As they were leading him away they seized on a man, Simon from Cyrene, who was coming in from the country, and made him shoulder the cross and carry it behind Jesus. Large numbers of people followed him, and of women too, who mourned and lamented for him. But Jesus turned to them and said, ‘Daughters of Jerusalem, do not weep for me; weep rather for yourselves and for your children. For the days will surely come when people will say, “Happy are those who are barren, the wombs that have never borne, the breasts that have never suckled!” Then they will begin to say to the mountains, “Fall on us!”; to the hills, “Cover us.” For if men use the green wood like this, what will happen when it is dry?’ Now with him they were also leading out two other criminals to be executed.

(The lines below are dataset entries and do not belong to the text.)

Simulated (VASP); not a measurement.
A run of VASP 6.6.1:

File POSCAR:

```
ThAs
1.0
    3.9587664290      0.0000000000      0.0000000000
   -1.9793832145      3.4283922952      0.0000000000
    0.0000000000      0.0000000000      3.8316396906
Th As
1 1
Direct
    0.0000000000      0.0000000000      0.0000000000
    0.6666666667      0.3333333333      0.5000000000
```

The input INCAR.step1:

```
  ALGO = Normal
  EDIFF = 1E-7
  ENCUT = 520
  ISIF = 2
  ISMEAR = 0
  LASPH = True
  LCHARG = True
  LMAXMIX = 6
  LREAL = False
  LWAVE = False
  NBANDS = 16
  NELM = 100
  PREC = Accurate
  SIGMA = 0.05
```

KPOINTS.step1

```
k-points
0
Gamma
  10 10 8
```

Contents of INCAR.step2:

              When they reached the place called The Skull, they crucified him there and the two criminals also, one on the right, the other on the left. Jesus said, ‘Father, forgive them; they do not know what they are doing.’ Then they cast lots to share out his clothing.


              The people stayed there watching him. As for the leaders, they jeered at him. ‘He saved others,’ they said ‘let him save himself if he is the Christ of God, the Chosen One.’ The soldiers mocked him too, and when they approached to offer vinegar they said, ‘If you are the king of the Jews, save yourself.’ Above him there was an inscription: ‘This is the King of the Jews.’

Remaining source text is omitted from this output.